This distinction matters because the tourism industry has promoted tourist entitlement as a moral claim. Marketing encourages travelers to expect service, to treat destinations as products, to prioritize their own satisfaction over host wellbeing. This orientation produces tourists who complain when locals are not friendly enough, when experiences are not authentic enough, when value is not sufficient. It produces behavioral patterns antithetical to genuine encounter.

A behavioral ethics would cultivate different orientations: humility instead of entitlement, curiosity instead of expectation, gratitude instead of complaint. These orientations would produce different behaviors, and different behaviors would produce different impacts. The same person traveling to the same destination can leave very different traces depending on how they behave.

Of course, individual behavior change is insufficient without structural change. A humble tourist arriving at an overcrowded destination still contributes to overcrowding. A grateful guest in a resort still participates in a system of extraction. Behavioral ethics does not replace political economy. But it does restore a dimension of analysis that political economy alone cannot provide.

The behavioral framing also allows us to think comparatively across time and culture. How have different societies organized tourism behavior? The pilgrimage traditions of medieval Europe involved long journeys, significant sacrifice, and (supposedly) spiritual transformation. The modern vacation involves minimal sacrifice and rarely claims spiritual significance. What changed, and what might change again?

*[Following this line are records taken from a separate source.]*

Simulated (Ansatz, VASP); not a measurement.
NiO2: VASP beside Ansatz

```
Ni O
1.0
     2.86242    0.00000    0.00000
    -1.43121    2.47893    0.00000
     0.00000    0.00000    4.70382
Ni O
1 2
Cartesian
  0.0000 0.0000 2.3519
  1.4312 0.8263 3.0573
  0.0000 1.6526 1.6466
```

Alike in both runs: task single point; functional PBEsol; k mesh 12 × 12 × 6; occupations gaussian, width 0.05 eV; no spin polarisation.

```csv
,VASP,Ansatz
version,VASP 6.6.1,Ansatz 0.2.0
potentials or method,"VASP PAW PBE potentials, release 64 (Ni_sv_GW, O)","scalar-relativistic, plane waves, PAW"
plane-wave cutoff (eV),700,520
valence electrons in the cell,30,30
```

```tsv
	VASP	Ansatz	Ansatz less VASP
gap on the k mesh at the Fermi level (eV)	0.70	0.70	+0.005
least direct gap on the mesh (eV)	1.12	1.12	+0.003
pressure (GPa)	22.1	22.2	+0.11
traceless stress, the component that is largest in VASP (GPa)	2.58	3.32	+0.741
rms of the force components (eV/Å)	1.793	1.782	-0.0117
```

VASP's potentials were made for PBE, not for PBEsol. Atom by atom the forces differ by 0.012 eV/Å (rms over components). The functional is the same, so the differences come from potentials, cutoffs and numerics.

Indigenous tourism practices often operated within reciprocal frameworks that modern tourism has abandoned. Visitors brought gifts. Hosts received guests according to elaborate protocols. The encounter was ritualized in ways that protected both parties. These practices were not perfect, but they embedded tourism behavior within ethical frameworks that the market has dissolved.

Can we recover or reinvent such frameworks? This is one of the questions the behavioral framing makes possible. If tourism is behavior, it can be ritualized, constrained, guided, and transformed. It is not a force of nature or an economic inevitability. It is something we do, and we can choose to do it differently.

The chapters that follow develop the ethical implications of the behavioral framing. They examine the moral asymmetry between tourists and hosts. They propose dignity as the missing principle in tourism ethics. They argue that tourism behavior should be governed by moral considerations that the industrial framing has obscured. Tourism is behavior, and behavior is subject to judgment.